Games rookie Sue Curran claims special honour

GOLDEN OLDIE: Susan Curran is New Zealand's oldest competitor in Glasgow.
GOLDEN OLDIE: Susan Curran is New Zealand's oldest competitor in Glasgow.

A lawn bowls rookie has set a new mark as New Zealand's oldest Commonwealth Games competitor.

Hamilton's Susan Curran, 67, began her competition in the B2/B3 partially sighted mixed pairs event in Glasgow yesterday with team-mate David Stallard.

She takes the record from fellow lawn bowler John Davies, who was 60 when he competed in the 2002 Games in Manchester.

But Curran is a true newcomer to the sport. "Three years ago, I hadn't had an outdoor bowl in my hand," she said.

Curran started playing September 2011, after playing indoor bowls, and made rapid strides.

"I'd only had two games when I went to the blind lawn bowls nationals in Brown's Bay and I got selected to make the development squad for the Blind Jacks."

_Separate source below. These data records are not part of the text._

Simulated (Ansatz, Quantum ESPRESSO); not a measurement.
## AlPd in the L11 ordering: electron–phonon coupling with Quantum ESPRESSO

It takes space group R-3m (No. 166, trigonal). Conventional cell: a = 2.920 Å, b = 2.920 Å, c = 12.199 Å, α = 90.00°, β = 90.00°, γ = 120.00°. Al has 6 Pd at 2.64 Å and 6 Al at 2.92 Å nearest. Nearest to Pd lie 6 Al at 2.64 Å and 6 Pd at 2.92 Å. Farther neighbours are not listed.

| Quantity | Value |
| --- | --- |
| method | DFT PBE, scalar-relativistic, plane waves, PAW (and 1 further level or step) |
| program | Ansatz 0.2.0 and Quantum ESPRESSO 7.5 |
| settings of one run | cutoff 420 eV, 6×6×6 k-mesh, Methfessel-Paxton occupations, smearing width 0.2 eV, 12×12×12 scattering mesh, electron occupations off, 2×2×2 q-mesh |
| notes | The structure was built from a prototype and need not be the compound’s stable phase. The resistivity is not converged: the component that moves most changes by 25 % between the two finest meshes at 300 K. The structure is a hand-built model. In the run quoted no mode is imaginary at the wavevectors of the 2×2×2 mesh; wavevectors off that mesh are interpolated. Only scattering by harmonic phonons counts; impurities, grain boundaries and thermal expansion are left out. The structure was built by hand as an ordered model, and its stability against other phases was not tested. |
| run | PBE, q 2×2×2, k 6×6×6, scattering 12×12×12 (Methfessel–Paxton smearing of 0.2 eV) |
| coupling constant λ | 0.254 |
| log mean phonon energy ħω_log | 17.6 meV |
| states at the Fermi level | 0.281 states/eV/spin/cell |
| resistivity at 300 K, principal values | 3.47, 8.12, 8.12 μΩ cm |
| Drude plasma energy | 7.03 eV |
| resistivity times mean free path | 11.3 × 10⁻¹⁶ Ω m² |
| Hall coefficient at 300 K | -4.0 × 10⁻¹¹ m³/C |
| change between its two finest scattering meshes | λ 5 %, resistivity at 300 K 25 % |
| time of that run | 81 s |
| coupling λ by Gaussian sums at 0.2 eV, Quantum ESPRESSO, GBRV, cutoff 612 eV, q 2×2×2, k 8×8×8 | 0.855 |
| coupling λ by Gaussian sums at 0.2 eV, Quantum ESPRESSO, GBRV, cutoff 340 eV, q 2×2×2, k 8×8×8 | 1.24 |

She quickly graduated to the full team for the blind lawn bowls world championships in Worthing, England last year.

"I had to play up a division last year, and came home with a silver and a bronze. This year I am in the division I'm supposed to be in, and am keen to do very well."

Curran has impaired vision, putting her in the B3 category.

"I can't see the far end of the bowling green. I have a little bit of peripheral vision but I don't have long-distance vision, and what vision I do have is very blurry - I don't recognise faces very well."

When not standing on the mat ready to bowl, she uses a monocular to help her gauge distances, then teams up with her director Christine Foster, who stands behind her, for deliveries.

"She initially stood in front, but she had to jump so many times to get out of the way," Curran laughed.

"She will give me the green and let me know where the other bowls are by the clock system, and I just have to work out the weight when I send the bowl down.

"If I go too wide or too narrow, or need to put weight on or take it off, I just have to make adjustments from the previous bowl."

Curran teamed up with Foster through indoor bowls in Hamilton.

"I'd been playing blind indoor bowls, and met Christine there. She took me to the first indoor nationals and then said she'd take me for outdoor bowls.

"My stepfather [John Reid] was also a massive influence. He persuaded me - and now, here I am."

But being in Glasgow just to compete won't satisfy Curran.

"I'm very keen to come home with a medal at the least - a gold if we can."